How much of a role do planetary atmospheres play in shaping these sounds? Several years ago, researchers at Penn State were morbidly intrigued by the Alien tagline, and decided to investigate how far a scream could theoretically be heard on Mars. They found that, while an average shriek could be heard for ¾ mile on our world, it would only go 53 feet in the atmosphere of Mars, which is 1% the density of ours. Its carbon dioxide air would noticeably lower the pitches produced by human vocal chords and geology alike.
More recently, scientists were able to hear actual sounds from Mars. Last May, the European Mars Express Satellite relayed the NASA Phoenix lander’s audio recordings it made during its descent to the planet’s surface. The probe is now settled comfortably in the artic wastelands of the Martian North Pole, hunting for frozen subsurface water. In orbit around Saturn, the Cassini spacecraft performed a similar task for Huygens in 2005, which recorded its own descent onto the moon Titan.
Our next and most prominent noisy neighbor is the sun, always a tumultuous hotbed of magnetically intricate flares, sunspots, and prominences. In October 2003, David Gurnett at the University of Iowa decided to take a particularly violent season of solar activity and scale the frequencies to the threshold of human hearing. Compressing hours of observations into a 15 second solar sound byte, the sun sounds more like a low-flying jet and hissing cockroach than a star.
But these are genuine sound waves. Electrons ejected in solar flares or the more massive coronal mass ejections move at a third of the speed of light, catching up with the surrounding solar “wind” of slower particles. Collisions between the two produce oscillations in the solar wind, observationally manifested as radio waves. These waves then decrease in frequency as the density of their medium decreases further away from the sun.
Milky Way Woodstock
Moving out to interstellar distances, astronomers also deduce sound waves in the gaseous nebulae that pepper our Milky Way Galaxy. The oft-imaged Orion, Horsehead, and Lagoonnebulae are particularly photogenic examples of these nurseries of star formation, dense agglomerations of interstellar gas, dust, and often shockingly complex organic molecules. Overall, these enormous, 1016 km- sized clouds maintain their shape through a delicate balancing act between the force of gravity, which wants to push everything together, and thermal pressure, which threatens to blow it all apart.

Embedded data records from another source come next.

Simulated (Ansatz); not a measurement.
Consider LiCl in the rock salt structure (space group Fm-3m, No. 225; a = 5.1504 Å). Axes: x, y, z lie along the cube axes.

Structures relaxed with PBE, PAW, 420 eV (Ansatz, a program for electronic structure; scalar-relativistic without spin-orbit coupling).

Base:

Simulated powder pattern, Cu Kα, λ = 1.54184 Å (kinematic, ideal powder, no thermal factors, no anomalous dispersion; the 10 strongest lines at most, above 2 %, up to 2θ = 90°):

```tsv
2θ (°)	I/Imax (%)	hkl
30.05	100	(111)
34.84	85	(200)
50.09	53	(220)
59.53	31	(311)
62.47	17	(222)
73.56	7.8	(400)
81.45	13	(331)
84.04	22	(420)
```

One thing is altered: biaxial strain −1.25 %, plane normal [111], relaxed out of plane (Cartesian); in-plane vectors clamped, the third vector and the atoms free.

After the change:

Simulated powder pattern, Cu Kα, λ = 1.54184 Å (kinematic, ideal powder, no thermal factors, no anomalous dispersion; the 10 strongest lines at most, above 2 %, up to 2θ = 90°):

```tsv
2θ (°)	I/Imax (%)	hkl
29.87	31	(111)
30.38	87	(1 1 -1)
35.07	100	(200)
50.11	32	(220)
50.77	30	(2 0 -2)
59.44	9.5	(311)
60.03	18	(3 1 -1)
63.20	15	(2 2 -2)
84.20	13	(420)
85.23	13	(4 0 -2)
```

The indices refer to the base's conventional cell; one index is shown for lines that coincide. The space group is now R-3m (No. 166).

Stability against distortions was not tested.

The particles in the nebulae, while at a chilly 10 degrees or so above absolute zero, move randomly and at varying speeds, creating momentarily denser regions where more particles have clustered together, and less dense regions where they have been evacuated. If these differences in particle density, or perturbations, are sufficiently small, they translate to transient disturbances in the nebula’s ambient pressure. This is the definition of sound. In this case it’s another messy static, with frequencies even lower than in moaning planets.
But if these perturbations are lucky, they may be large enough for gravity to win the war against thermal pressure, and trigger a local gravitational collapse that accelerates until a new star is born. These are the “failed” sound waves of which Astronomers are so fond. Then the freshly minted starstuff has the option of reverberating in all those exotic solar modes, not just listlessly wailing in the interstellar medium.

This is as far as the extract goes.